Vasto
A distributed high-performance key-value store. On Disk. Eventual consistent. HA. Able to grow or shrink without service interruption.
Vasto scales embedded RocksDB into a distributed key-value store, adding sharding, replication, and support operations to
- create a new keyspace
- delele an existing keyspace
- grow a keyspace
- shrink a keyspace
- replace a node in a keyspace
Why
A key-value store is often re-invented. Why there is another one?
Vasto enables developers to setup a distributed key-value store as simple as creating a map object.
The operations, such as creating/deleting the store, partitioning, replications, seamlessly adding/removing servers, etc, are managed by a few commands. Client connection configurations are managed automatically.
In a sense, Vasto is an in-house cloud providing distributed key-value stores as a service, minus the need to balance performance and cloud service costs, plus consistent and low latency.
Architecture
There are one Vasto master and N number of Vasto stores, plus Vasto clients or Vasto proxies/gateways.
- The Vasto stores are basically simple wrapper of RocksDB.
- The Vasto master manages all the Vasto stores and Vasto clients.
- Vasto clients rely on the master to connect to the right Vasto stores.
- Vasto gateways use Vasto client libraries to support different APIs.
The master is the brain of the system. Vasto does not use gossip protocols, or other consensus algorithms. Instead, Vasto uses a single master for simple setup, fast failure detection, fast topology changes, and precise coordinations. The master only contains soft states and is only required when topology changes. So even if it ever crashes, a simple restart will recover everything.

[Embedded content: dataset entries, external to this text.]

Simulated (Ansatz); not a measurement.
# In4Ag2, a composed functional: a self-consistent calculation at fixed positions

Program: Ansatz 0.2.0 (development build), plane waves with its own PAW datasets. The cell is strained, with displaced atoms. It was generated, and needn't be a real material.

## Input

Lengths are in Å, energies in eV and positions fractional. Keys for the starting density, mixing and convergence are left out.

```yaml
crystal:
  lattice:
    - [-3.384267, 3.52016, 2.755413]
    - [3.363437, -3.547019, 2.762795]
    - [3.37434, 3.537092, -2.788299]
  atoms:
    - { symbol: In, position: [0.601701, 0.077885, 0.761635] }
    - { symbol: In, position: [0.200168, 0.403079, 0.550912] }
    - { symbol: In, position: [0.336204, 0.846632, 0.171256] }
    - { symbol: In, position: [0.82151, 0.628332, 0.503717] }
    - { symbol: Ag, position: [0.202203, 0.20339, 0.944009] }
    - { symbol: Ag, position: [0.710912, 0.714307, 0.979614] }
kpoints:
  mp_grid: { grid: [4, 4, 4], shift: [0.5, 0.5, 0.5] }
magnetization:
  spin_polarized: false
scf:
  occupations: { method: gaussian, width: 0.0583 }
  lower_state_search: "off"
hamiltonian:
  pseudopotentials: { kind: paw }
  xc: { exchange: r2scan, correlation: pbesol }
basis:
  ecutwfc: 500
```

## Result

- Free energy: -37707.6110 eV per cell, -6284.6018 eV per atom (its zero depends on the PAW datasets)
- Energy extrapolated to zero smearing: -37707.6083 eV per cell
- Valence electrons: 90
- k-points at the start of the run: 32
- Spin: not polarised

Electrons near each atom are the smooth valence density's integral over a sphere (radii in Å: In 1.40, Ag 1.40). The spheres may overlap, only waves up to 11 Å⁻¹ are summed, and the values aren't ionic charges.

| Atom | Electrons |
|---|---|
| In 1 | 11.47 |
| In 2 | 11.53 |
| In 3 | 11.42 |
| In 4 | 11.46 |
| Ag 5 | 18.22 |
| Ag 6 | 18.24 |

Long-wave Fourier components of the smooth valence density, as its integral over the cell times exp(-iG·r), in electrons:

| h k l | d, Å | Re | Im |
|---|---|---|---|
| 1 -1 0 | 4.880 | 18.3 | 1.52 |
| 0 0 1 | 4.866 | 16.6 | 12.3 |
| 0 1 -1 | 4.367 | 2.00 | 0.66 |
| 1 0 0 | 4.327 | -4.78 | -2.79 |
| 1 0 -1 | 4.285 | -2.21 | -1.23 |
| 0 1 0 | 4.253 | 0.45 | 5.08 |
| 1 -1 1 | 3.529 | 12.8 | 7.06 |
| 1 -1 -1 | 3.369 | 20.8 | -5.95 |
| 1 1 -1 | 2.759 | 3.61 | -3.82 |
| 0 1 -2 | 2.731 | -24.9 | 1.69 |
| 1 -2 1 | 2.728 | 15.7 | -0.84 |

The Vasto stores simply pass get/put/delete/scan requests to RocksDB. One Vasto store can host multiple db instances.
Go applications can use the client library directly.
Applications in other languages can talk to the Vasto gateway, which uses the client library and reverse proxy the requests to the Vasto stores. The number of Vasto gateways are unlimited. They can be installed on any application machines to reduce one network hop. Or can be on its dedicated machine to reduce number of connections to the Vasto stores if both the number of stores and the number of clients are very high.
Life cycle
One Vasto cluster has one master and multiple Vasto stores. When the store joins the cluster, it is just empty.
When the master receives a request to create a keyspace with x shards and replication factor = y, the master would
- find x stores that meet the requirement and assign it to the keyspace
- ask the stores to create the shards, including replicas.
- inform the clients of the store locations
When the master receives a request to resize the keyspace from m shards to n shards, the master would
- if size increased, find n-m stores that meet the requirement and assign it to the keyspace
- ask the stores to create the shards, including replicas.
- prepare the data to the new stores
- direct the clients traffic to the new stores
- remove retiring shards
Hashing algorithm
Vasto used Jumping Consistent Hash to allocate data. This algorithm
- requires no storage. The master only need soft state to manage all store servers. It is OK to restart master.
- evenly distribute the data into buckets.
- when the number of bucket changes, it can also evenly dividing the workload.
With this jumping hash, the cluster resizing is rather simple, flexible, and efficient:
- Cluster can resize up or down freely.
- Resizing is well coordinated.
- Data can be moved via the most efficient SSTable writes.
- Clients aware of the cluster change and can redirect traffic only when the new whole new server are ready.
Eventual Consistency and Active-Active Replication
All Vasto stores can be used to read and write. The changes will be propagated to other replicas within a few milliseconds. Only the primary replica participate in the normal operations. The replica are participating when the primary replica is down, or in a different data center.
Vasto assumes the data already has the event time. It should be the time when the event really happens, not the time when the data is feed into Vasto system. If the system fails over to the replica partition, and there are multiple changes to one key, the one with latest event times will win.
Client APIs
See https://godoc.org/github.com/chrislusf/vasto/goclient/vs
Example
// create a vasto client talking to master at localhost:8278
vc := vs.NewVastoClient(context.Background(), "client_name", "localhost:8278")
// create a cluster for keyspace ks1, with one server, and one copy of data.
vc.CreateCluster("ks1", 1, 1)
// get a cluster client for ks1
cc := vc.NewClusterClient("ks1")
// operate with the cluster client
var key, value []byte
cc.Put(key, value)
cc.Get(vs.Key(key))
...
// change cluster size to 3 servers
vc.ResizeCluster("ks1", 3)
// operate with the existing cluster client
cc.Put(key, value)
cc.Get(vs.Key(key))
...
Currently only basic go library is provided. The gateway is not ready yet.